@rosborne979,
rosborne979 wrote:I don't think it's possible for any two cultures to interact without changing each other to some degree. Usually the greater degree of change is in the "weaker" technology/culture, if for no other reason than simple attrition.
During the Sengoku, or warring states period of Japanese hsitory, roughly 1560-1600, several warlords attempted to conquer Japan. Oda Nobunaga took over the leadership of his clan. The Oda clan were nobodies, but Oda Nobunaga was brilliant, and able to think outside of his culture. He used firearms, while denying them to anyone else in Japan. He brought down the Ashikaga shogunate, but did not try to become shogun himself (which would have united the other clans against him). The Ashikaga shogunate had relied on Buddhist monks to run the bureaucracy, so Oda Nobunaga attacked their home monastery on Mt. Hiei, and then enlisted the survivors to fight for him. They helped him to defeat the powerful Ikko-Ikki Buddhist sect, depsite the support of Mori clan.
Oda Nobunaga was assassinated, and his successor proved unable to cope with the power he attempted to wield. There was a brief power vacuum. A companion of Oda Nobunaga from childhood, Matsudaira Motoyasu, who had changed his name to Tokugawa Ieyasu just before Nobunaga's death, began to quietly re-unite Nobunaga's forces, including the Sohei, the warrior monks, and he began to accumulate firearms. Like Nobunaga, he took the firearms, but outlawed christianity--he took what he wanted from western culture, and rejected what he saw as destructive of his native culture. In 1600, Tokugawa Ieyasu defeated his main rivals, and soon thereafter was asked by the emperor to take over the duties of shogun.

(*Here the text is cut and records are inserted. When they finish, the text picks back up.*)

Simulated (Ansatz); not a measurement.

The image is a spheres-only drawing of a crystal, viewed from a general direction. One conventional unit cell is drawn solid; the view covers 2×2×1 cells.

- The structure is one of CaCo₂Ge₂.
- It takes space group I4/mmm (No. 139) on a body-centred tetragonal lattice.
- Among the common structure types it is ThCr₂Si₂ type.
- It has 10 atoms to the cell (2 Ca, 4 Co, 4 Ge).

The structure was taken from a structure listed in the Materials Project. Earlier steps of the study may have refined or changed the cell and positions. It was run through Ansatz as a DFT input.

Tokugawa then clamped down on all western influences in Japan. Firearms were forbidden (except for an elite shogunal bodyguard, and cannons to defend Edo, now called Tokyo). Christians missionaries were either deported or killed. All trade with Europeans was restricted to Nagasaki, and the main purpose of the trade was to get Chinese silk. The Tokugawa shoguns ruled Japan until the 1870s.
Without going into the details, the fall of the Tokugawa shogunate lead to the creation of modern Japan. Also without going into the details to explain it, Japan chose the British to be their European mentors. They bought warships from British shipyards while they learned the technologies necessary to someday build their own shipyards and their own ships. They progressed rapidly enough to go to war with China in 1895, and to take the island of Formosa (now known as Taiwan). They went to war with the Russians in 1904, and all but destroyed the Russian Navy. In 1911, they invaded and occupied Korea. Taking Formosa and Korea gave them secure food supplies, and it also whetted their appetite for foreign conquest and imperial expansion.
Through it all, the wisest, most effective Japanese leaders took what they found useful from western civilization, and rejected the rest. They adapted what they found useful, and often improved upon it--in 1941, Japan had the fastest battleships, the most modern destroyers and the best torpedoes in the world. It didn't save them from defeat at the hands of the Americans, but only the massive industrial power of the United States could defeat them--no one else in the world could have done.
To this day, much of the Japanese culture which existed in 1560 is still a part of their world. They still see the world in fundamentally different ways than we do. Certainly they have many flaws--but my point is that far from being overwhelmed by a technologically superior culture, they were able to use parts of it, to reject the rest of it, and to adapt it to their own cultural imperatives. I'm not a fan of historical "laws," i don't believe we can extrapolate from the past universal themes which apply in all situations. China, a wealthy and powerful empire when the Portuguese first arrived, was overwhelmed within a few centuries, and is only now becoming wealthy and powerful from adopting and adapting western ways. The Japanese experience, that of a far smaller and weaker empire than China's was, i think, gives the lie to any notion that one culture must inevitably succumb to a technologically superior culture.
Quote:If we were to encounter an extraterrestrial race with superior technology, I doubt they would have to do anything more than interact with us in order to effectively overwhelm our existing culture.
The Japanese would steal their technology and adapt it to our use, and then China would mass-produce it through sweated labor, or even slave labor. Both nations would rely on American and European universities to perfect the systems.